Sky News Interview: First Edition: China, Hong Kong



SUBJECTS: China, Hong Kong 

PETER STEFANOVICHOSTPeter, good morning to you, thanks for joining us. What are your thoughts on the move by the Chinese to say, well, don’t go. 

PETER KHALIL, MP: Peter, I think obviously another disappointing announcement by the Chinese government around this travel advisory. And I actually thought Senator Birmingham, the government minister, handled that pretty well on the weekend when he noted how unhelpful those comments were. Look, you know, of course there are incidents of racism in any country really, and Australia has its problems with that as well. But in a relative sense, we are probably one of the safest countries in the world for international students. We obviously have had tens of thousands of international students who’ve studied here successfully and had a wonderful experience. So look, it’s hard not to see this in the broader pattern of those announcements on trade, and on barley, around the inquiry. And again, that is where the disappointment is. And I think my advice – if they’d ever take it, to the government – is to stand firm on these issues. We have to stand firm on our principles, and the way that we do things and not be deterred because of these types of, forms of pressure, if you like. 

STEFANOVIC: And that is what appears to be happening when it comes to the government. So is it your view that it is the university sector that will be used as a pawn in the latest stoush between China and Australia? 

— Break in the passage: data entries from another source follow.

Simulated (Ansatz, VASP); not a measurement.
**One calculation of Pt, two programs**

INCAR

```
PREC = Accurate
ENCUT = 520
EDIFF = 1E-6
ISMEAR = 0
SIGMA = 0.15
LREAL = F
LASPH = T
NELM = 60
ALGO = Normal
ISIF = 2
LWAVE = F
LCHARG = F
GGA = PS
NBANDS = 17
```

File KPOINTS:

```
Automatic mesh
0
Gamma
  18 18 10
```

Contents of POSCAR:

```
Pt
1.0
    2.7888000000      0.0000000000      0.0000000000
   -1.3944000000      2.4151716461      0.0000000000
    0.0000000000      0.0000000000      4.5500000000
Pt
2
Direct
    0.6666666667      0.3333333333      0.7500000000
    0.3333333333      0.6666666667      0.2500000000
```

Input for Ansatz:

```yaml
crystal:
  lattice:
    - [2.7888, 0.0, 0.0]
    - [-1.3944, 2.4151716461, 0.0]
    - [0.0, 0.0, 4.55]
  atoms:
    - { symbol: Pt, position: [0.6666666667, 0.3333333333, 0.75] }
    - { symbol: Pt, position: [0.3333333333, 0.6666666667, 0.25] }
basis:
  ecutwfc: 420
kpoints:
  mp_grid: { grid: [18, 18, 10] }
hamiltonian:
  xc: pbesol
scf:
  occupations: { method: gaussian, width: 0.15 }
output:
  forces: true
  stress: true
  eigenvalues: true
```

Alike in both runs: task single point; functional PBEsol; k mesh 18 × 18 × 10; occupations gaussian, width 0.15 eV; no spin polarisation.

KHALIL: Well, obviously there are economic interests that, you know, you turn the screws and there’s a lot of pressure on the university sector. There’s been a lot of reliance on international students, obviously. And obviously China is one of the bigger places where international students come from. When I say we shouldn’t be deterred as a nation, I think whatever those economic interests are, whether they’re in tourism or whether it’s the university sector, whether it’s the mining sector, whatever it might be, there has to be an understanding of the national interest on this and the importance of us standing fast to our principles around the rule of law, around doing things in a way which we can’t be split off. We can’t be separated and divided when it comes to these things. And it is difficult because we’re talking about significant impacts on some of these sectors. But if you allow one to fall, then the dominoes kind of fall. 

STEFANOVIC: So, would you classify this as part of a trade stoush? 

KHALIL: Well, it’s hard to pin it towards a trade stoush because the Chinese Government is well within their rights to offer travel advisories on any issue. If they want to offer a travel advisory to students, they can, or to tourists, they can – we do that as well, Peter – when we assess risks in other countries, we advise Australians not to travel. So I’m saying it’s hard to connect them all. Although some smart people might draw the dots together. 

STEFANOVIC: Well, what do you mean by that? I got what you mean. Yeah, I know what you mean, okay (laughs). Now just onto Hong Kong, a lot more business folk out of Hong Kong have come forward in recent days, Peter and said that Hong Kong as we know it is dead. It’s been taken over by Chinese effectively; it is more of a Chinese state now than it ever has been before. And a lot of businesses are now leaving and going to Singapore and setting up business. Is this more of what we can expect going forward? 

KHALIL: Well look, I’ve been talking about this and advocating on behalf of the people of Hong Kong for a couple of years now. And the great concern, the great worry that we all have is that the one country, two systems approach is being diminished, dismantled before our very eyes. Particularly in the more recent move of the national security laws. And you’re seeing people in Hong Kong who are starting to think, well, can we salvage this? Can we retain that autonomy under the basic law? And the majority start to think that’s not possible. The Hong Kongers themselves think that there’s no way forward. That’s very, very sad. So our great concern is that this is only going to go in this direction. And despite the bravery of those protesters, the bravery of the people of Hong Kong to stand up for their democratic freedoms, their rights, it is still going in a particular direction, which unfortunately means that the one country, two systems approach is really falling apart. And that’s the sad thing about what we’re seeing unfold in Hong Kong.